The quality of this delivery service stands and falls with the van driver who “owns” a particular route or area. They are paid per drop, i.e. per delivery. Therefore, even though the customer / parcel recipient may have received a very early courtesy email from the company, excitedly announcing delivery “today”, if the driver has many, or as is often the case, too many parcel drops along one particular route, he / she either runs out of time or simply doesn’t bother heading to a location with fewer drops. It doesn’t matter whether the customer has paid for delivery within a certain timeframe, or even paid for overnight delivery, Fastway drivers will drop off the parcel as and when it suits them.
This happened to me again this month. I had ordered an item I needed for my upcoming holiday; the excepted delivery date was a comfortable four days prior to my planned departure. On the morning, I received the delivery announcement at 7.18hrs by email; at 16.18hrs, an email arrived saying delivery had been attempted. This was untrue; I work from home. The same happened the following day at 18.06hrs. I sent a complaint through the Fastway website but as it was after office hours on a Friday, a reply was only sent the following Monday after I had gone on holidays – without the item I had ordered and not received.
Once I had returned from abroad, Fastway arranged a renewed attempt for my parcel to finally be delivered. As per usual, the early morning email arrived; then, at 15.25hrs, I received a call from the van driver. To be fair, the man had only just started on that route and was entirely polite and professional. However, he did inform me that he had so many deliveries to fulfil that day, that he was only driving one route, and it would not be ours. He apologetically told me that, given the number of deliveries on the other route, it wouldn’t be “viable” to also call out to my address. He did promise delivery on the following day and was as good as his word. That is how I got to take delivery of my parcel almost two weeks after the previous driver should’ve dropped it off.

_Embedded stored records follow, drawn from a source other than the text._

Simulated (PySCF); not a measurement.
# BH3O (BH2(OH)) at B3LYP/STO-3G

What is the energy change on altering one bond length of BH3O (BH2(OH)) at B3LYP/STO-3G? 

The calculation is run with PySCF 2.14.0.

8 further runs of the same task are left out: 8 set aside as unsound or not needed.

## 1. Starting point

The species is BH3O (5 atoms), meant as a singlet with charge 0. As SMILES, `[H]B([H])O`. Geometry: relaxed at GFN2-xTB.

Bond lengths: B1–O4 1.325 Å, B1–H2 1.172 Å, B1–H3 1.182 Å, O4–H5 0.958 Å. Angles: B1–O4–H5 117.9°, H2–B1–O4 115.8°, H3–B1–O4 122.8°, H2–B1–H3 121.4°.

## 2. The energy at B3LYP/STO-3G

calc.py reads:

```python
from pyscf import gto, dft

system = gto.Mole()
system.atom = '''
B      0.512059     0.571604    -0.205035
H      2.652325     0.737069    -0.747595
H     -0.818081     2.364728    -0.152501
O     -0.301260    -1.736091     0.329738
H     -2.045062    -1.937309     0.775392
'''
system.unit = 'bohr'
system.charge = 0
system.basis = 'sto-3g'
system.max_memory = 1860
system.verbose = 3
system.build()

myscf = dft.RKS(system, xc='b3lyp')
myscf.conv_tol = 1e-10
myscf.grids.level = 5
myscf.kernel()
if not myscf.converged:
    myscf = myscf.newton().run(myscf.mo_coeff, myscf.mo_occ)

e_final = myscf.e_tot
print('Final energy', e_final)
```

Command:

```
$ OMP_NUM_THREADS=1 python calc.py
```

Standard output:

In my opinion, this is unacceptable and it is not the first time this has happened to me. For a while, there was a Fastway driver on our route that was as reliable as they come. He might only arrive after 19hrs on an evening, but if you got your email in the morning, you knew you were going to have your parcel that day. Period. The company urgently needs to put the foot down on the “bad eggs”. No matter how helpful and usually prompt the customer service agents are (and they generally are that), if the driver doesn’t do what the company is paid for, i.e. promptly deliver parcels, then it’s not a lot of good to the customer.